Tuesday, May 31, 2005

life, death and the many stages of life.

i have been so wrapped up in my own sorrows that i failed to see the people around me.
Someone really close is getting married and i am overjoyed. Its amazing how someone else's happiness can rub off u. i wanna help, be there through the whole process, despite my own pain.

bro hao's grandfather just passed. made me realise how fragile life is. heart hurts for him cos he has always been one of my best friends. always been there for me. i hope i can give him the support.

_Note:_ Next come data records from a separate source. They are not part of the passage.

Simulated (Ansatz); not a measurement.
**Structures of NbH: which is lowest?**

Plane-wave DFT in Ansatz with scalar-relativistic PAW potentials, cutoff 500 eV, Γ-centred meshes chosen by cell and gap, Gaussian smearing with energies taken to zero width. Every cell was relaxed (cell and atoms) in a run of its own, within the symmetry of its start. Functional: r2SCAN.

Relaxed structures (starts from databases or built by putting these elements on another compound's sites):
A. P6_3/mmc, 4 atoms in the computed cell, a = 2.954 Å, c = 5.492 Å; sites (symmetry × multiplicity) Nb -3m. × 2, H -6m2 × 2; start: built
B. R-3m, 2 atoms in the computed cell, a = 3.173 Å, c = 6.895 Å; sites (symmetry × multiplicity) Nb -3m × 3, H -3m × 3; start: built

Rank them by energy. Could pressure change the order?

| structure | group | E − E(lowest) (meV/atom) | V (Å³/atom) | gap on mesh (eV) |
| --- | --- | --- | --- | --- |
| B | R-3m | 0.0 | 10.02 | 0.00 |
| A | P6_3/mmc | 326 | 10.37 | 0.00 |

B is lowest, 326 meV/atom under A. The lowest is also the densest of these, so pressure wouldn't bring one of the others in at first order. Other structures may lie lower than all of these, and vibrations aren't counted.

i so badly want someone to share my sorrows and my joy. i cant be playing anymore games, i just want someone to be there wholeheartedly. cos i know i will be able to be there for the rest of my life.

always.

Monday, May 30, 2005

I'm trying my best to move on. To forgive and forget...

Tuesday, May 24, 2005

It was a whirlwind of events over this long weekend. Tears and heartbreaks aplenty. Keep wondering if my heart can actually break anymore..... cos dunno if there's any of it left.

I saw things that i never wanted to see, in my whole life. I broke down on the spot. It hurts so much that its almost impossible to imagine. No words can really relay it.

I dunno what to think of it and there' s really nothing more to say.

It is weird how everything happened so fast. I finally got the talk i wanted from him. It was good. It is almost impossible for anyone else to understand how i can forgive him for what he has done, and everything he put me through, by just walking out. It amazed me too. I didn't think i could love him that much. I didn't know that i was capable of doing that. Even i underestimated how i felt.

There is closure. We know we want to be in each other's lives, and will always be, no matter what happens. We are best friends, and we will always be.
Corny but true that i can finally say, i wish that he can find his happiness and i hope i find mine.

Come what may.

To all my friends who knows what happened, you don't hafta understand why i did what i did, just know that i'm ok. Thanks for always standing by me, standing up for me, crying with me, and for all the love, hugs and words. I love you guys.

For now, i have found peace. I hope.

Thursday, May 19, 2005

YESTERDAY was just great! It was shopping spree day, and revelled in the good company of HJ, my partner in crime at work. Yakking, guffawing and walking is our thing, and alot of fun, we had.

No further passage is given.